The following screenshots show the CSS3 transform effect when we do a mouseover:

CSS3 transform 3D further extends the spaces into three axes and it currently works only on Safari and Mobile Safari. The following screenshot from WebKit.org shows a 3D card flipping effect when we do a mouseover:

CSS3 animation

CSS3 transition is one type of animation. It declares the tweening animation between two styles of the elements.

CSS3 animation is one step further. We can define key frames of an animation. Each key frame contains a set of properties that should change at that moment. It is like a set of CSS3 transitions applied in sequence to the target element.

The AT-AT Walker (http://anthonycalzadilla.com/css3-ATAT/index-bones.html) shows a nice demo on creating a skeleton bone animation with CSS3 animation key frames, transform, and transition:

 

Learning more detail of new HTML5 and CSS3 features


HTML5Rocks (http://html5rocks.com) from Google provides a solid quick start guide on new HTML5 elements and CSS3 properties.

Apple also showcases how appealing it can be by using HTML5 in the WebKit-based browser in their homepage (http://apple.com/html5).

CSS3 Info (http://www.css3.info) is a blog with the latest CSS3 news. It is a good place to get the latest CSS3 spec status, compatible list, and basic CSS3 codes.

 

The benefit of creating HTML5 games


We explored several key new features from HTML5 and CSS3. With these features, we can create HTML5 games on browsers. But why do we need to do that? What is the benefit of creating HTML5 games?

No third-party plugin required

With the native support of all those features in modern browsers, we do not require the users to pre-install any third-party plugin in order to play. These plugins are not standard. They are proprietary and usually require an extra plugin installation that we may not be able to install.

Supporting iOS devices without plugin

Millions of Apple iOS devices around the world do not support third-party plugins such as Flash Player. Despite whatever reason Apple does not allow Flash Player running on their Mobile Safaris, HTML5 and related web standard is what they get in their browsers. We can reach this user base by creating HTML5 games that optimize for mobiles.

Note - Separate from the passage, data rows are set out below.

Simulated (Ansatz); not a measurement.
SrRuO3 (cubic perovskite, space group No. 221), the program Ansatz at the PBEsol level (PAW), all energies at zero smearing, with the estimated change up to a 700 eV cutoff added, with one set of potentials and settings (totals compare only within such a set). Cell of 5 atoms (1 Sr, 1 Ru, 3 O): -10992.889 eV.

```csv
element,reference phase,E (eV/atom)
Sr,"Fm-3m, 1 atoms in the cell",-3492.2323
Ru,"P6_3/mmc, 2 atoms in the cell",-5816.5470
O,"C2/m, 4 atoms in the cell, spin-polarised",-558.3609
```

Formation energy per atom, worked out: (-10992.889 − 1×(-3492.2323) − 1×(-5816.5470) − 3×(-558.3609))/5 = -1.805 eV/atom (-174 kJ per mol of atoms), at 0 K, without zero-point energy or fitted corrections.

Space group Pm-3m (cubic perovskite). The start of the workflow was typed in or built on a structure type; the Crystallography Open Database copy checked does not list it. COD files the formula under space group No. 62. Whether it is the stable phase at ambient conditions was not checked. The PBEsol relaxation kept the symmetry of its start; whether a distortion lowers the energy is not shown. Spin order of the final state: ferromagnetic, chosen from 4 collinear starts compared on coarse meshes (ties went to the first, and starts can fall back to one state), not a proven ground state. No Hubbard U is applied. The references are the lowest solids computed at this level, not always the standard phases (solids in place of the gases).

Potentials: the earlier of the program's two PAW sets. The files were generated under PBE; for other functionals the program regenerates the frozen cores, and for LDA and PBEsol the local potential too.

Breaking the boundary of usual browser games

In traditional game designing, we build games within a boundary box. We play video games on a television. We play Flash games in web browsers with a rectangle boundary.

With creativity, we are not bound in a rectangle game stage any more. We can have fun with all the page elements and we can even use many browser windows to compose a game. Furthermore, we can even just use the URL bar to create a game (http://probablyinteractive.com/url-hunter). It may sound confusing, but it is because not many web pages have done this yet.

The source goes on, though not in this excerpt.